Chao, Mary. “Perseverance helps sell brownfield site in Farmington.”
Rochester Democrat & Chronicle — October 7, 2007
Ten years of aggressive marketing finally paid off for Pyramid Brokerage industrial agent Dave Farrington.
Farrington's listing for a 12-acre site on Victor-Manchester Road in Farmington — the former home of laminating company Griffin Technology — resulted in a sale last month to S&W Redevelopment of North America, a Syracuse-based firm that specializes in re-using brownfields. The challenge to selling the site was the contamination. Brownfields are abandoned industrial lands that have been contaminated.
Farrington found that S&W wasn't intimidated by the project. The site at 6132 Victor-Manchester Road appealed to S&W largely because of its location, said project manager Terence Maliga, calling the heavily traveled Route 96 corridor one of the fastest-growing areas in the region.
Maliga worked with Pyramid to negotiate with Ohio-based Diebold Inc., which owned the site. Diebold is the parent company of Griffin Technology, which closed the Farmington plant in the mid-1990s, Maliga said, declining to disclose terms of the deal.
Much has to be done before the site is marketable. The groundwater has to be treated and chemical oxidation processes have to be applied. Maliga estimated the cleanup could cost more than $1 million. The success of the project depends on commercial interest once the site is redeveloped, Maliga said.
S&W has been involved in several brownfield cleanup projects, having recently sold property in Kingston, Ulster County, to Walgreen Co. for development. The site was given to S&W by the local school district. S&W spent two years cleaning it up before selling it to Walgreen for $1.2 million earlier this year.

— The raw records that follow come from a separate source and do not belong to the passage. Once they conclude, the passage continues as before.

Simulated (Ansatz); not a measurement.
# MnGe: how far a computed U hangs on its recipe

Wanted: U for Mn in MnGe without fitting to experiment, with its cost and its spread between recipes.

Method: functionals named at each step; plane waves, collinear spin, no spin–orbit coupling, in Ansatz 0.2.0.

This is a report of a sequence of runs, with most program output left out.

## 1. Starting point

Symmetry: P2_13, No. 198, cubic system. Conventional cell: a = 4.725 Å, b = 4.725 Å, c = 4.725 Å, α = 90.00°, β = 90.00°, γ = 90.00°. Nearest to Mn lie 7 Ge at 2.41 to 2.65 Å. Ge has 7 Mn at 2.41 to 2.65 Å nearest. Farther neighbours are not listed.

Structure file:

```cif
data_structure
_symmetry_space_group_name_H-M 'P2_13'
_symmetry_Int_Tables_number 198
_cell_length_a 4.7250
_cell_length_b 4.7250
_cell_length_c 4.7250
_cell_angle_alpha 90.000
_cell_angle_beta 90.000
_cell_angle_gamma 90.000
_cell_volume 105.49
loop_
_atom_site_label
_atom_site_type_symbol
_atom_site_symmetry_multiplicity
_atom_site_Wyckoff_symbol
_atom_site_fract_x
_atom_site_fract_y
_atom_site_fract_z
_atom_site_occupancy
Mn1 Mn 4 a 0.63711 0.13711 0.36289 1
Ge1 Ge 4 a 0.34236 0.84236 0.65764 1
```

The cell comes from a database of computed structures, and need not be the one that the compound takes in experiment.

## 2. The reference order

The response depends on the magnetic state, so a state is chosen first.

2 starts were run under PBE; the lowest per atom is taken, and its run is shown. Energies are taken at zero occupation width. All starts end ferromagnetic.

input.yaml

S&W is exploring all options for the Farmington acreage and has not decided on a definite development plan, Maliga said.
While it could be a multiple-use site, with commercial, retail and housing, S&W also is considering the possibility of working with hotel developers, he said.
The extensive cleanup costs had deterred other potential buyers, but not S&W.
"We are a brownfield developer," Maliga said. "All we do is buy contaminated sites."